But then my partner pointed out that I'd also read everything Heinlein had ever written when I was a child, and a lot of books by other people, some fairly right-wing, militaristic, crypto-fascist, etc., and hadn't been particularly influenced by them, other than to think about what was wrong in their worldviews, from my perspective, anyway.

Having a working mother back in the early 60s when this was not really common for a white middleclass child may have had something to do with my becoming a feminist at a very early age, but my mother was far from being a radical in political terms. I was raised until the age of about 12 or 13 without any continuing religious influences, except for one grandmother who kept trying to put me into Bible classes, but I didn't see her often at all. Then my mother converted to Judaism, but I was old enough that she simply asked my to keep kosher in the house out of respect for her, so while I studied the basic principles with her, I wasn't being pressured to adopt any particular faith, which was a good thing because by then I'd already developed the basic structure of my own beliefs, which were not at all like those of Judaism or Christianity.

So what was it? What made me initially susceptible to a left-wing/socialist and at the same distinctly spiritual and mystical set of perspectives on the world I live in? Sometimes it seems to me as though I have always felt this way, and that I uncovered my core beliefs rather than developed them, as I would read or hear one thing that said to me "yes, of course, that just feels right" and then read or hear something else and feel that there was something basically wrong about it - and that the rest was simply refining my feelings of "rightness" and "wrongness" with evidence and reason.

And how about you?

Books and Values

[identity profile] wolfinthewood.livejournal.com 2006-08-18 08:59 pm (UTC)(link)
For me, as a child and a teenager, books had the power to expand my sense of what was possible: they took me far outside the narrow confines of suburban London and my fundamentalist Christian family. I certainly took values from them. For instance, the story of Beowulf made a huge impression on me; I decided that the important thing was not survival, but always fighting back, however terrifying one's adversary. But when the values expressed in books didn't make sense in terms of my own experience, I rejected them. In my early teens I enjoyed John Buchan's adventure stories. But I rejected the explicit anti-semitism in some of those stories; growing up in north-west London, I came into contact with Jewish people all the time. My closest friend at school was half Jewish. Buchan's anti-semitism didn't even make me angry (though it does now); I dismissed it as simply stupid.

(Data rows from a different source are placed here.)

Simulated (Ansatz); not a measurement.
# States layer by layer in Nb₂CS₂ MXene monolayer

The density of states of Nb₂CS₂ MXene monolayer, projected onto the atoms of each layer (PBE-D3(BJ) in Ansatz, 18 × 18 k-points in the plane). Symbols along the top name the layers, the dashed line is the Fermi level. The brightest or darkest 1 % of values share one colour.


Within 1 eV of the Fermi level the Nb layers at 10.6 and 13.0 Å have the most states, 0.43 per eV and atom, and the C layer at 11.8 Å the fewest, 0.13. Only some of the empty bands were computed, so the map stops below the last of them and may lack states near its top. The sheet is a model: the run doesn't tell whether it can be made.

I was an angry, rebellious kid; one of my strengths, as I now think. At twelve I was arguing with my father over his sexist attitudes, which for him were enjoined by the Bible. Again, I think the deciding factor for me was that male superiority didn't make sense in terms of my own experience. I knew I was cleverer and more capable than most of the males I encountered!

I have no doubt that having a bolshie, critical outlook helped me survive the experience of recognising that I was gay, in what was then a pretty hostile cultural environment. Books helped; oddly enough, the passage from Sword at Sunset you cite was one of the first positive depictions of a gay relationship that I ever met with. This was back when I was about thirteen. I didn't begin to identify as gay until several years later.

On the other hand, coming out as gay reinforced my sense of being an outsider, made me more inclined to identify with outsiders and outsider figures, and more inclined to be critical of conventional social values and sceptical about what I was told by those who claimed to be authorities.

Re: Books and Values

[identity profile] morgan-dhu.livejournal.com 2006-08-18 11:13 pm (UTC)(link)
I was rebellious but not angry - a rather odd combination, I've found. I thing that growing up in an environment in which my mother could be very supportive of me one moment and violently abusive the next made me distrust all authority, something that remains pretty true even today. I knew you couldn't reject it completely, becasue there was some good, but I also knew that authority could be capricious, illogical and unreasonable.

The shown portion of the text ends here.